I was distressed when I learned that President Trump has asked the Pentagon to stage a military parade in Washington, D.C., at some future time. The president was impressed with the Bastille Day parade he attended in Paris last year. That parade has a long history and, according to The Washington Post, often includes troops of countries other than France. (There were U.S. troops in the parade Trump witnessed, for example.) The Bastille Day parade is a French institution and not simply a display of French militarism.
Trump’s parade is something else. After praising the French procession, the president said, “We’re going to have to try to top it.” Trump, of course, always has to have the very best. The White House suggested that a D.C. parade will give citizens an opportunity to honor our military. One must suspect, however, that the event is less for him or the nation to honor the military than it is for the military to honor him.
Autocrats love their militaries, as the military is the ultimate source of an autocrat’s power. At least for now, the military is not the source of our government’s authority, but the president does enjoy the trappings of dictatorial power. No doubt, Mr. Trump admires Soviet Union and Russian parades and, most likely secretly, those of the Democratic People’s Republic of Korea as well.

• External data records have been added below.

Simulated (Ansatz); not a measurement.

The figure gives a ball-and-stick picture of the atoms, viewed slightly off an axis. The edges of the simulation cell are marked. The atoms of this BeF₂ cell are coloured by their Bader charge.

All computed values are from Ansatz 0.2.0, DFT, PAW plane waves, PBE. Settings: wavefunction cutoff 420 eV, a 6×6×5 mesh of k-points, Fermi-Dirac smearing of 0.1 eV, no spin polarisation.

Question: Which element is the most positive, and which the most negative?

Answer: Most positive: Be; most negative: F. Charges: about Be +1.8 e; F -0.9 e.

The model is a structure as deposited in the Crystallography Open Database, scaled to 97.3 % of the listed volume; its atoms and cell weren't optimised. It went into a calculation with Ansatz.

The predominantly military parade is America is an anomaly. Such affairs have been staged mainly to celebrate the successful conclusion of wars, though inaugural parades during the cold war sometimes have had more than token military components.
For Trump, presiding over a military parade would be a demonstration to North Korea and the rest of the world that our military is powerful, that the president’s nuclear button is very big, as it were.
To American citizens, on the other hand, the proposed extravagance is a profligate use of time and money, as well as a distraction of the military from more pressing missions. Americans hardly need additional opportunities to honor the troops; one could easily argue that our military gets more attention than is healthy in a democracy. Do we really need warplane flyovers, military color guards, and ceremonies honoring wounded warriors at sporting events, for example?
To allies and adversaries, the Trump parade will be a sign of increasingly unpredictable and unilateral militarism on the part of the United States. It will be seen as a threat to world peace, discomforting both friends and enemies.
It is my hope that citizen shaming, and perhaps even congressional action, will kill the idea of staging a military parade in Washington so President Trump can say that his parade is bigger than President Macron’s.